Ken's nasal drone is part of his brand, and not always in a good way, but he is one of the very few politicians who speaks like a human being, whether he's in campaign mode or not.

I ask him if the hostility towards him from the Boris camp and most sections of the press is the result of the personality politics he himself helped create during his battles with Margaret Thatcher in the 80s and during his time as mayor.

"I never created a cult of personality. The media did," he says.

"This is the weakness of the directly elected politician rather than the party.

"We're broadly following America down the path towards the dumbing down of politics. You look at the Republican primary down there. It's been unremitting negative attacks between one Republican and another. No serious issue about policy."

The atmosphere in west London is as glum as anywhere on earth. Ken's two handlers – young sunny blondes with the disciplined streak of professional political people – encourage us down to the market where it's a bit busier.

A woman is smoking a cigarette outside a betting shop, staring down at her feet. "Hello," Ken says. She doesn't seem to have any idea who he is. "Hello, how are you?" she asks. "Fine. Horrible weather."

She nods. "You've got to remember it's April," she says, as if imparting a pivotal piece of advice. "April showers."

An old woman walks by wagging her finger at Ken. "Never, never, never," she mutters menacingly. Moments later, a man pushes past us. "Disappear will you Ken, for f**k's sake," he says.

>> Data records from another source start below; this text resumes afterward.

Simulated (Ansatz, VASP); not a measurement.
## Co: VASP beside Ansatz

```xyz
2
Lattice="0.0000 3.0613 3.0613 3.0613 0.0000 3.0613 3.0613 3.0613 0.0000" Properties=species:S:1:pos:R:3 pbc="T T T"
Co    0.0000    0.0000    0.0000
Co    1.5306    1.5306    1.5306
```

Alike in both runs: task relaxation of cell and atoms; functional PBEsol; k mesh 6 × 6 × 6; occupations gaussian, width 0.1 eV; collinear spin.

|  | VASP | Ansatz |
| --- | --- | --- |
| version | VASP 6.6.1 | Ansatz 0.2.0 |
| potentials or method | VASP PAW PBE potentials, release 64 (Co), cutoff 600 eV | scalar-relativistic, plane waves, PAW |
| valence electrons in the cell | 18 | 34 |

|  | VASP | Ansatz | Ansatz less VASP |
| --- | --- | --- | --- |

This is the exception. For the most part, the reception is extremely warm. It should be. This is his core constituency. Inner London on the deprived fringe of Fulham and Kensington, where upmarket bars turn into fruit and veg stalls and the old west end communities rub up against the Asian and Caribbean immigrant families who frequent the street markets and halal butchers.

Ken smiles nostalgically at the fruit in the market. "When did they first decide to start putting vegetables in little silver trays?" he says. "They all used to be in boxes."

Do you feel areas like this have changed all that much, I ask?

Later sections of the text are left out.